In this representation, all the coatings rest on one another as in the installation state and the complete module of the induction heating device 15 is pressed onto the underside of the hob plate 13. However, the representation is not to scale and is instead purely diagrammatic. Thus, in particular the coatings 24 and 26 are shown much thicker than in actual practice. As described hereinbefore, the coating can be made of aluminium, because such coatings can be readily applied to the aforementioned insulating layers.
FIG. 2 shows a variant of an induction heating device 15′ and here the structure of said device is shown in an exploded diagrammatic manner with the individual parts shown separately for ease of examination. Above the induction coil 17′ there are once again two insulating layers 20′a and 20′b over which once again runs a thermal insulation 22′, which is here made from mica. These parts correspond to those in FIG. 1. The difference is that the thermal insulation 22′ does not carry an electrical conductive coating, but instead only the insulating layers 20 a′ and 20′b carry the coating. Insulating layer 20′a carries a first coating 24′ and insulating layer 20′b a second coating 25′. Thermal insulation 22′ has no electrically conductive coating. This is advantageous in that a coating of the material of the thermal insulation 22′ with conductive material may in some cases be difficult. Moreover, the insulating layer can be provided in mass production form with a corresponding, electrically conductive coating and then only a single type of insulating layer has to be processed.
In connection with the constructions of FIGS. 1 and 2, it is pointed out that an electrical contacting must be performed on the electrically conductive coating provided and relative to the grounding connections 28. This is not shown in detail in the figures, but can easily be implemented by one skilled in the art. For example, a connection can take place through the flat adhesion of a conductive pad or the like to a cable.
In connection with the drawings it is also pointed out that here the induction heating device is an assembled module attached as a single part during installation to the induction hob 11 or below the hob plate 13. In practice, this is usually implemented in such a way that the insulating layer has a self-adhesive on one side and in this way can be adhered to the top of the induction coil 17 and then the thermal insulation 22 is fixed thereto. For example, it can also be stuck on or otherwise attached. Alternatively, it possible to use a two-sided adhesive tape or the like. A further alternative involves providing an adhesion coating on both sides of the upper insulating layer 20. Thus, in practice the coatings on induction coil 17 form a flat union, which is firmly attached to the induction coil.
Advantageously the thermal insulation 22 engages on the underside of hob plate 13. In one embodiment of the invention there is no electrically conductive coating on the hob plate 13, which in the case of a coating on thermal insulation 22 is provided in the manner shown in FIG. 1 on the underside. Within the scope of the invention, it is also possible to only provide one insulating layer 20. For simplification reasons during production, it is also possible for only this insulating layer to have on its top surface an electrically conductive coating connected to a grounding connection.
Even if the coatings 24, 25′ and 26 are thin, for example in a range below the aforementioned 100 μm, the resulting effect is still possible, namely that leakage currents can be shunted off via them to a grounding connection 28 and therefore to ground and not to the user. Thus, if electric power, or voltage and frequency, at the induction coil is raised above the normal level, it is possible to ensure that higher eddy currents are not induced in the cooking utensil 12. It is possible to avoid a voltage drop with potential difference in the utensil due to the eddy current flow, which in the case of contact on the part of the user with said utensil 12 could give rise to a small electric shock. The discharge of the leakage currents reduces the electric voltage at the cooking utensil and in this way eliminates the electric shock rise.

Claims

1. An induction heating device for an induction hob comprising a support plate serving as a hob plate, said induction heating device comprising a flat induction coil for placement below said support plate, wherein above said induction coil there is provided at least one thin electrically conductive coating attached to said induction heating device, wherein said thin electrically conductive coating is connected to a grounding connection.
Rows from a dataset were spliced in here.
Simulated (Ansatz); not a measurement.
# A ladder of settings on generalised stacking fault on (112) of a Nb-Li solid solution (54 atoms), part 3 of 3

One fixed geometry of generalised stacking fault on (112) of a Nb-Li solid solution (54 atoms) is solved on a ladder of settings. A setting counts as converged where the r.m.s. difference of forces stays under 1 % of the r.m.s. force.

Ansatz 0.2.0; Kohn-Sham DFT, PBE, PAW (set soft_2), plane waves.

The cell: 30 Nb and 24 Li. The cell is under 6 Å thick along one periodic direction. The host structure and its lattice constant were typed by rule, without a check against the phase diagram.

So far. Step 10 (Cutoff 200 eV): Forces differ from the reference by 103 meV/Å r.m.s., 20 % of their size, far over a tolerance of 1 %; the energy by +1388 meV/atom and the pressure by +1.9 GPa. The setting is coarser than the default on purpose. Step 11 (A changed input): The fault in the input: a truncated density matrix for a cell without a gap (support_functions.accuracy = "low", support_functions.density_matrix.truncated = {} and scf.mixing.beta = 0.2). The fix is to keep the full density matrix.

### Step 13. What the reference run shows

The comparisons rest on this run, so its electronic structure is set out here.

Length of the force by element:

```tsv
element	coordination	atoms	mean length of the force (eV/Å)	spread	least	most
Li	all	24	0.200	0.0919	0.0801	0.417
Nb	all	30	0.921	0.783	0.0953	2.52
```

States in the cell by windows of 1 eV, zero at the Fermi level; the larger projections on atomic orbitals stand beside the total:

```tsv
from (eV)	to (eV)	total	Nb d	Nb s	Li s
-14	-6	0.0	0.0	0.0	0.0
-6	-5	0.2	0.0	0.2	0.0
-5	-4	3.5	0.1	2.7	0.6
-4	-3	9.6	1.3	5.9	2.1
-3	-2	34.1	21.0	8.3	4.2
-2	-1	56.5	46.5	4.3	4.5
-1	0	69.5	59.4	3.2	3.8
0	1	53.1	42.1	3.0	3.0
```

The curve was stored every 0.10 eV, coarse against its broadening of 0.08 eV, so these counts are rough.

2. The induction heating device according to claim 1, wherein said thin electrically conductive coating comprises a flat material positioned above said induction coil.

3. The induction heating device according to claim 2, wherein said flat material comprises an electrical insulation.

4. The induction heating device according to claim 2, wherein said flat material comprises a thermal insulation.

5. The induction heating device according to claim 3, wherein said electrical insulation above said induction coil is adhered to said thin electrically conductive coating.

6. The induction heating device according to claim 5, wherein said electrical insulation is adhered to said induction coil.

7. The induction heating device according to claim 6, wherein said thermal insulation is adhered to said thin electrically conductive coating.

8. The induction heating device according to claim 1, wherein said thin electrically conductive coating no more than 100 μm thick.

9. The induction heating device according to claim 1, wherein said thin electrically conductive coating is less than 80 μm thick.

10. The induction heating device according to claim 1, wherein said thin electrically conductive coating is made from a material with an electrical resistance higher than that of copper.

11. The induction heating device according to claim 1, wherein said thin electrically conductive coating comprises graphite or aluminium.

12. The induction heating device according to claim 1, wherein said thin electrically conductive coating is connected in a high impedance manner with said grounding connection.

13. The induction heating device according to claim 1, wherein said thin electrically conductive coating has a surface area which is at least as large as a surface area of said heating coil.

14. The induction heating device according to claim 1, wherein said thin electrically conductive coating laterally projects over said induction coil.

15. The induction heating device according to claim 14, wherein said thin electrically conductive coating laterally projects over said induction coil by at least 10% of a diameter of said induction coil.

16. The induction heating device according to claim 1, wherein said thin electrically conductive coating has a shape of a spiral, a fork, or a star.

17. The induction heating device according to claim 1, wherein there is a thermal insulation above said induction coil and said thermal insulation is attached to said electrically conductive, thin coating.

18. The induction heating device according to claim 17, wherein said thermal insulation is adhered to said thin electrically conductive coating on an underside.

19. The induction heating device according to claim 1, wherein two thin electrically conductive coatings are provided in a spaced apart parallel manner.

20. The induction heating device according to claim 19, wherein said two thin electrically conductive coatings have at least one component between them.

21. An induction hob comprising a:

support plate forming a hob plate; and

an induction heating device positioned below said support plate wherein the induction heating device comprises an induction coil and a thin electrically conductive coating attached to said induction coil wherein said conductive coating is connected to an electrical ground.

22. The induction hob according to claim 21, wherein said thin electrically conductive coating is positioned parallel to said support plate and positioned between said induction coil and said support plate, wherein further said thin electrically conductive coating is not in contact with said support plate.

23. The induction hob according to claim 22, wherein said support plate is a glass ceramic plate.

24. The induction hob according to claim 21, wherein said induction heating device is positioned onto an underside of said support plate and electrical insulation is positioned between said induction heating device and said support plate.

25. The induction hob according to claim 21, wherein said induction heating device is positioned onto an underside of said support plate and thermal insulation is positioned between said induction heating device and said support plate.